On the starboard side, looking east along the German shore, the distant town visible on the horizon with a cluster of church towers and a harbor is Lindau -- a Bavarian island town at the easternmost end of the German lake shore, famous for its harbor entrance guarded by a lion statue and a lighthouse. Lindau marks the point where Germany, Austria, and Switzerland nearly meet at the lake's southeastern corner. Beyond Lindau, the Austrian city of Bregenz sits at the very southeastern tip of the lake. Bregenz is the capital of the Austrian state of Vorarlberg and is famous for the Bregenzer Festspiele -- the Bregenz Festival -- which features opera performances on a floating stage (Seebuhne) on the lake. The stage, which can accommodate up to 7,000 spectators, hosts productions with spectacular sets built directly over the water, and performances against the backdrop of the sunset over the lake have become one of the iconic cultural experiences of the Alpine region.

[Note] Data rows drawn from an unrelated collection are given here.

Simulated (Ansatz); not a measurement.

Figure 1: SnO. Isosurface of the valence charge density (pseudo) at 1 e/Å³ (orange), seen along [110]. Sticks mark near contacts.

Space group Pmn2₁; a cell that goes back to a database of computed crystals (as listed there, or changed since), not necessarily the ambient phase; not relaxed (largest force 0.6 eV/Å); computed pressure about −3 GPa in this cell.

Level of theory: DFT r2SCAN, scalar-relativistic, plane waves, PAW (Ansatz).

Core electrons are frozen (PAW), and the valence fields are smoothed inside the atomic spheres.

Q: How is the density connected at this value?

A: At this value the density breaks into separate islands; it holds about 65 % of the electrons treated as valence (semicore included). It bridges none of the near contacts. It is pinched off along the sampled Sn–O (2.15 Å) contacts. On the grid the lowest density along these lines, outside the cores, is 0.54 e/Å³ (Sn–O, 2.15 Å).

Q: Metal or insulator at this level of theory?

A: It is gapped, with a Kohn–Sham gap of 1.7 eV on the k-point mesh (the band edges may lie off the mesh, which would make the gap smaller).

Looking west along the German shore, on a clear day you may see the silhouette of Meersburg -- a charming wine town with a castle that claims to be the oldest continuously inhabited fortress in Germany. The Meersburg vineyards produce Spatburgunder (Pinot Noir) and Muller-Thurgau wines that benefit from the lake's moderating climate. The car ferry from Meersburg to Konstanz is one of the busiest lake crossings.
Segment 4: Arrival and Context
[Duration: 6 minutes | Final approach and docking]
As the boat enters Friedrichshafen harbor, you are completing a crossing that has been made by countless travelers over many centuries -- though your predecessors used wooden sailing boats, medieval cogs, and later, steam-powered ferries rather than modern catamarans.
Lake Constance occupies a unique position in European geography. It is the point where the Alps end and the German plateau begins, where the Rhine pauses its northward journey, and where three nations share a common shore. The lake has been a connector rather than a divider throughout history -- trade, culture, and ideas have flowed across its waters as freely as the boats that carry them.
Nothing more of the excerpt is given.